Rotational Molding Cure Time (minutes): Exxon method, using a clam shell rotational molding machine, Model FSP M-60. The time necessary for a rotational molding formulation, typically in granular, micro-pellet, or powder form, to fuse into a void free part at a given temperature. Too little cure time will result in voids or air pockets, too much cure time will degrade the resin from which the part is formed. Resin degradation is exemplified by an increase in resin viscosity (drop in melt index), and or severe color shifting towards a yellow/brownish part. This may quantified by measuring carbonyl formation on the inside surface of the rotationally molded part, or generally in the industry by using the arm dart impact tests discussed above.

Melt Strength as defined by a method outlined by G. Meissner, Pure & Applied Chemistry, Vol. 42, pg. 553, 1975.

Particle Size Distribution, measured by the amount retained on a screen, as defined by ASTM D-1921 using a Rototap Model B, 100 gm sample, 10 minute shake.

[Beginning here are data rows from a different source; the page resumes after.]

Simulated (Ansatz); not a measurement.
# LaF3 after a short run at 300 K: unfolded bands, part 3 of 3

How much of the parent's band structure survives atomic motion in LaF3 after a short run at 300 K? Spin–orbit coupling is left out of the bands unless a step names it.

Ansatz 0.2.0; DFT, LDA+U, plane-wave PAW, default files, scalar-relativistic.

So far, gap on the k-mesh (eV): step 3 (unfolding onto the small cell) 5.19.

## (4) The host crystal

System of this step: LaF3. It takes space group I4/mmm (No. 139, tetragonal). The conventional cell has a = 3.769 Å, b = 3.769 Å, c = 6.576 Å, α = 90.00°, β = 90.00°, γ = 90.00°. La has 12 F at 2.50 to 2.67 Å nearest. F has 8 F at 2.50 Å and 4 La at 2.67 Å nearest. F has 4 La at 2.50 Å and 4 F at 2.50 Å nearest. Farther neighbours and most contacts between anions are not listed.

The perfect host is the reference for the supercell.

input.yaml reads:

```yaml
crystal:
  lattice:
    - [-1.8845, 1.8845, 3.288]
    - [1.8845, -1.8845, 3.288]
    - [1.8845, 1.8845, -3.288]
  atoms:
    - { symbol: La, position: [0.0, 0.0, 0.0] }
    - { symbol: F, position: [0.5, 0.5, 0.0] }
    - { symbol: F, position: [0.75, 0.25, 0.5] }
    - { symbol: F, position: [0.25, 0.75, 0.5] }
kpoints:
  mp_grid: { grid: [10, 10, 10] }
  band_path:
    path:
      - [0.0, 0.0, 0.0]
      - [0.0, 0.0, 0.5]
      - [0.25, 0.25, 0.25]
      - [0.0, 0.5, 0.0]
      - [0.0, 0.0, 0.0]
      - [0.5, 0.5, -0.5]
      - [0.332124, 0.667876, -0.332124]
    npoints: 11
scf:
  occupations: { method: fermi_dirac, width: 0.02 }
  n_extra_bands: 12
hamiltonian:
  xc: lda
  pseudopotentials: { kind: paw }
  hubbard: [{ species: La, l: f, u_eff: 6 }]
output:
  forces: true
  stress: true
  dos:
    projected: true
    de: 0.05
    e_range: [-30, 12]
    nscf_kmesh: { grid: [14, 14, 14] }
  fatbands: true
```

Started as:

Dry Flow of particles measured in seconds by a Funnel Flow Test, as defined by ASTM D-1895, Method A on a 100 gm sample. High values of dry flow or no flow denote poorer powder quality as the tumbling action of the powder will not be uniform, and this part forming will be poorer.

Bulk Density in g/100 cc as defined by ASTM D-1895, Method A, using a minimum of a 200 gm sample. Melt Index is defined by ASTM D-1238 using 2160 grams at 190° C, units in gm/10 minutes, or decigrams/minute, dg/min).

Density is defined by ASTM D-1505, units in gm/cc.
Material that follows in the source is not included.